How to Get Organized: A System for Computer Files
People who know me would say I’m a very organized person. For example, I can find a receipt from six years ago in less than five minutes and the same goes for books, clothes, cooking utensils, and just about everything that exists in the real world. Cyber space is another issue. How to get organized has been a problem for me since I got my first computer in 1984–until a week ago. That’s when my son, Nick, explained his system to me, and it’s changed my world. The irony of this is that while Nick’s real world organization skills appear to be lacking, his attention to detail, and his systematic approach for organizing computer files, is nothing short of miraculous. In preparation for backing up my computer so that I could download a new operating system (I’m still using Vista), Nick drew an organizational chart.
At the top, he wrote the word EVERYTHING. “Forget about Documents,” he said. Underneath that were folders that made sense in my world: Business, Family, Media, Personal Projects, Planning, and Archives. Business, my most visited folder, is subdivided into: Workshops, Client Projects, Continuing Education, Books (I’ve written), eBooks (I’m writing), Website, Fiction (I want to write), and Interviews (I will be conducting to gather data). The Archives folder contains everything from 2000-2011 that I’m no longer working on, filed by title and date, according to my old system. To find anything, I always had to conduct a “search” with varying degrees of success.
Of course, if you were to adopt this system, your folders and sub-folders would be different. Nick, for example, has a very structured hierarchy of folders and sub-folders for classifying his movies, music, and videos. My media folder only contains seven sub-folders: Apps, Audio, Books, Collections, Kindle, Photos, and Video.

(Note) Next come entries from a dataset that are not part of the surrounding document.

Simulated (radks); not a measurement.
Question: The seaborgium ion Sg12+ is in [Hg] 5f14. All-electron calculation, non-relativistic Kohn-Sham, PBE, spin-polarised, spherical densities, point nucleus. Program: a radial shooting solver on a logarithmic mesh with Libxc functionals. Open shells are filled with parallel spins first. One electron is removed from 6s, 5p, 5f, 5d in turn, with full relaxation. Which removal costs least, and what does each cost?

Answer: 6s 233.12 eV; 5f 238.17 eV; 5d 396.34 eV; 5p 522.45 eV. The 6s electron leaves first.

I’ve been using this system for a week, and it has made my life so much easier. I can actually find the files I want to work with in record time. And, my desktop is about as uncluttered as its ever been. An option I haven’t implemented is keeping all of my active files on my desktop. My fear is that they’ll never get back into the right folder when I’m done with them, but this system works for Nick so I’m going to give it a try.
Whenever I find something that works for me, I like to share it. If this system helps you get organized, let me know.